The commercial exploitation of television did not begin in the United States until the late 1940s. The FCC followed its example from radio and established licensing procedures for stations seeking permission to transmit television signals. It became the oversight body for the U.S. television industry.



The FCC has applied to television a prohibition similar to that imposed on radio against the broadcast of obscene and indecent material. For purposes of parental control, the Telecommunications Act of 1996 mandated the establishment of an advisory committee to rate video programming that contains indecent material. The act also stated that, by 1998, new television sets had to be equipped with a so-called V-chip to allow parents to block programs with a predesignated rating for sex and violence.

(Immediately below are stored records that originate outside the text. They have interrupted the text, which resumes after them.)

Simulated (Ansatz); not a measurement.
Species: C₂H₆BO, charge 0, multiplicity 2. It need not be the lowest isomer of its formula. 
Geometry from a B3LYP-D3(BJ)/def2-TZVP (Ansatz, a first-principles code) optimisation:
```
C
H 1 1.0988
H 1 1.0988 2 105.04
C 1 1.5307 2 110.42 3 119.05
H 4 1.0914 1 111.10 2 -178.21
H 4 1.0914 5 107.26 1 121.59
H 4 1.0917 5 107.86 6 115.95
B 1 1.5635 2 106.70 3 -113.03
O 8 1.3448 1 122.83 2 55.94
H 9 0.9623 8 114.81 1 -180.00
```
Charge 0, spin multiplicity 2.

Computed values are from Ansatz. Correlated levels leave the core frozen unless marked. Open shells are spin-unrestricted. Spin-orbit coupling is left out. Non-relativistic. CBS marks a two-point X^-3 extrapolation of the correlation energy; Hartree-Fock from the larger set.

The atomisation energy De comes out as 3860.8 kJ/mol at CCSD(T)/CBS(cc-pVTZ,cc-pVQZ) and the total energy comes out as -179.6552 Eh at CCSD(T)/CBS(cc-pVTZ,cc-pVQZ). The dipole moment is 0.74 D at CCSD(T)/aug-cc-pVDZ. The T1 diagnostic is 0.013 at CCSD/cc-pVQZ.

Cable television became a viable commercial form of telecommunication in the 1980s. Both the FCC and local governments had an interest in regulating cable systems, with municipalities awarding a cable system franchise to one vendor. Cable operators negotiated system requirements and pricing with local governments, but federal law imposed some restrictions on rates to consumers. Concerns about rate regulation led Congress to enact the Cable Television CONSUMER PROTECTION and Competition Act of 1992 (Pub. L. No. 102-385). The act gave the FCC greater control of the cable television industry and set rate structures to control the price of cable subscriptions. The Telecommunications Act of 1996, however, reversed the 1992 act by ending all rate regulation. The act also allowed the seven regional telephone companies to compete in the cable television market to end the monopoly that cable systems had enjoyed under the previous regulatory scheme.

For customers who cannot obtain cable television programming, the transmission of television signals by satellite has been a practical solution. Since their introduction in the 1990s, direct broadcast satellite systems have competed with cable television systems, offering high-quality video and audio signals, and access to a wide range of programming.